SJ: Let’s talk about Hong Kong cricket here. In your capacity of the CEO, what are your challenges, both in the short term and in medium/long term? 

TC: Short term, number 1, screaming in red writing in huge bold font is, facilities. At the moment we only have 3 grounds that have turf wickets. After the handover, Hong Kong cricket unfortunately we lost about 4 grounds that were on military grounds at that stage, but over time there has also been other grounds, generally in schools, unfortunately that have been eaten up by astroturf football pitches, or the school doesn’t have cricket there any more. So being able to secure cricket facilities for kids and for adults that want to play is unfortunately the biggest constriction at the moment to the development of the sport here. Number two would be engaging the local community. Cricket has been here for 100 years…

SJ: Forever!

TC: Exactly. Ever since the British have been here cricket has been here. There have been times in history–I have seen some great paintings, or photographs, sorry, of Chinese Hong Kong kids playing cricket in the streets in the late 1800s and early 1900s, but unfortunately that passion hasn’t grown like it has in India or in other subcontinental countries where it is a genuine passion. 

People talk about “why would you want to play cricket or push cricket in Hong Kong, there is no where to play it.” But I think it’s the other way around–when you want to play cricket, you will find places to play. You see some great articles and pictures of Pakistan, for example, of tape ball cricket in back alleys and more or less slum conditions where people are finding ways and chances to play cricket. So local engagement is a big one. We really need to make sure the sport fits Hong Kong’s next generation. There is a very full sports market because we play in the one season because of the tropical climate. We enjoy it, but it means we can’t play sports during the summer months, so every sport is played between the months of September and April/May, and the longer the season gets the hotter it gets at each bookend of the season, so that also means the fields that you might be able to play both sports, being a summer winter sport, normally in more temperate conditions we cannot. So we’re competing with soccer, we’re competing with rugby. 

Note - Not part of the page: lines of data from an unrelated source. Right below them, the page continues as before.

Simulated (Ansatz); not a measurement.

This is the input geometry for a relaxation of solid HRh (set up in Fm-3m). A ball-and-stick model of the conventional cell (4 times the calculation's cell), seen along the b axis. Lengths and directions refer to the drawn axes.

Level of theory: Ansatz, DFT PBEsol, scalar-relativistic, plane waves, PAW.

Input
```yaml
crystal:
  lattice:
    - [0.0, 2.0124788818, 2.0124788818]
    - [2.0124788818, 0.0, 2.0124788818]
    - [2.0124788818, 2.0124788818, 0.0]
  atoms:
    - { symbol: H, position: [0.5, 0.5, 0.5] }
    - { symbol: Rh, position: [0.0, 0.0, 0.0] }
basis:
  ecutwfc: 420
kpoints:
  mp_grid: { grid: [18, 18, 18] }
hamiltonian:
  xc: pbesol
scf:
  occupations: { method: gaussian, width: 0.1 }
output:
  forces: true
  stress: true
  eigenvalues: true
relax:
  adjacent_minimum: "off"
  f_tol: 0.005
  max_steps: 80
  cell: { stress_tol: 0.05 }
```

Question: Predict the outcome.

Rugby is huge here on the back of the Sevens, so there are hundreds of millions of Hong Kong dollars there to invest in facilities and development programs, so we have twenty employees here including groundsmen and coaches, and rugby has at the moment I think about one hundred and twenty. So you probably wouldn’t know it, but there is a lot of hard work behind the scenes of rugby and the Sevens and the Fifteens, but that’s how well they are doing, but that’s what we are up against. So being able to engage the local community with a sport like cricket, which on the face of it is quite complicated–you can’t just turn up at a ground and understand what is going on–so I think the challenge for the sport here is to really get junior programs that make sense, similar to what Brazil has done. Their work has been just to make it fun and show the fun aspect of it, and how easy it can be and how easy we can make it for them to get access to the chance to play, but also for us to engage with the parents as well, the ones who are making the decisions about which sports the kids play, and to have them see cricket. 

SJ: Do you have a target of number of adult players that you want to have by the end of 2016/2017? Or how many school children how many you want to be playing, and within that school children in terms of.. because Hong Kong is more than 90% Chinese, how much of that community do you want participating? Do you have targets of that sort?

TC: Well, I’ll tell you that the adult numbers at the moment are maxing out at a thousand full time cricketers that are playing in a league,  it being the Challenge League, which is very much a recreation community cricket Sunday league, and our top tier premiere league. I think we’ve really got to be setting targets around how many kids, and local Hong Kong Chinese kids are going to be playing, and it really does depend again on facilities. We’re hopefully about to announce a new facility coming on which will have three cricket grounds, which will be a boon for what we can do for cricket here development wise, but I’d like to think that of the probably 4000 kids that we have in programs at the moment, we’d like to be able to double that in the next two to three years by not only using the new grounds we have but also by having more targeted development programs that actually have the chance to scale when they succeed, rather than taking a shotgun approach and just sending development officers out to as many schools as they can and running courses, because I don’t think that is going to succeed. There are so many sports out there we need to find where the success will be and then grow from there. Rather than looking at a short term one year goal as an example, I think we really need to look more midterm there and get some success out of the programs we’re developing now, which will be around that cricket Hong Kong Sixes brand, and be able to scale them when they succeed. It’s evident in Hong Kong that there are so many sports out there and so many offerings to schools, that we’ve got to be a lot more targeted in where we go and really find partners out there rather than just do courses blindly and hope people are going to turn up. 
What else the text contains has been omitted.